PJM has received 80 proposals that address onshore and offshore needs that would facilitate New Jersey’s goal of delivering 7,500 MW of offshore wind generation by 2035.
The proposals were submitted under a provision of PJM’s transmission planning process called the State Agreement Approach, which provides an avenue to incorporate public policy goals into PJM’s Regional Transmission Expansion Plan (RTEP). Typically, RTEP projects are driven by reliability or market-efficiency criteria.
Aaron Berner, Senior Manager – Transmission Planning, presented the results of the competitive solicitation process at the Oct. 5 meeting of the Transmission Expansion Advisory Committee (TEAC). The window for submissions was open April 15 to Sept. 17.
Both incumbents (existing Transmission Owners) and non-incumbents (merchant developers) submitted proposals, Berner said, noting that 57 include voluntary commitments to cap costs. Some involve upgrades to existing facilities; others proposed greenfield (completely new) development.
The submissions offer combinations of individual proposals, expanding the number of solutions beyond the number of proposals received, he said.
The proposals fall into four categories:
- Option 1a: onshore upgrades on existing facilities (45 proposals)
- Option 1b: onshore new transmission connection facilities (22 proposals)
- Option 2: offshore new transmission connection facilities (26 proposals)
- Option 3: offshore network (eight proposals)
“These are just the combinations as supplied by the entities,” Berner said. There may be an opportunity as well for PJM, in concert with the New Jersey Board of Public Utilities (NJBPU), to look at various proposals and determine that some of them might be paired up differently.”
Proposal evaluations are ongoing, and more details are expected to be available for the November TEAC meeting.
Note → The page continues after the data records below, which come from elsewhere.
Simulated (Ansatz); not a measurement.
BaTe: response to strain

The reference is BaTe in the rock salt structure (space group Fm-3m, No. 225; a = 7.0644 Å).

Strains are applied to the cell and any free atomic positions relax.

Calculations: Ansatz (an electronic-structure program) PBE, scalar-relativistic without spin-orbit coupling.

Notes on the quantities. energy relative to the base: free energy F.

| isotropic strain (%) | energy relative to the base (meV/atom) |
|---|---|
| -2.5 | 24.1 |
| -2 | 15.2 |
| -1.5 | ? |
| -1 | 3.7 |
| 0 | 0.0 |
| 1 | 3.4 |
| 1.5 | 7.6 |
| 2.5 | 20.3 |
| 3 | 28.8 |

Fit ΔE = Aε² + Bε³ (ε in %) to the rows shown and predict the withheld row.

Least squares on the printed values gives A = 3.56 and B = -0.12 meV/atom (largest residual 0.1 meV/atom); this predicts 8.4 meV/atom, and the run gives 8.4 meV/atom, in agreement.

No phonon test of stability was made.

New Jersey is the first state to make use of PJM’s State Agreement Approach provision, a provision of PJM’s Open Access Transmission Tariff. The State Agreement Approach was created as a means to develop needed transmission projects to implement their policy goals, in this case the development of a reliable, cost-effective offshore wind transmission solution.
The State Agreement Approach enables a state, or group of states, to propose a project to assist in realizing public policy requirements as long as the state (or states) agrees to pay all costs of any state-selected buildout included in the RTEP. Those costs would be recovered from customers in those states.
PJM and the NJBPU announced the effort last November, and the Federal Energy Regulatory Commission accepted the study agreement Feb. 16.
The project proposals will be evaluated by PJM and the NJBPU, with the state retaining the right to elect whether to move forward with any projects. According to a guidance document issued by the NJBPU, it is targeting the second half of 2022 for that decision.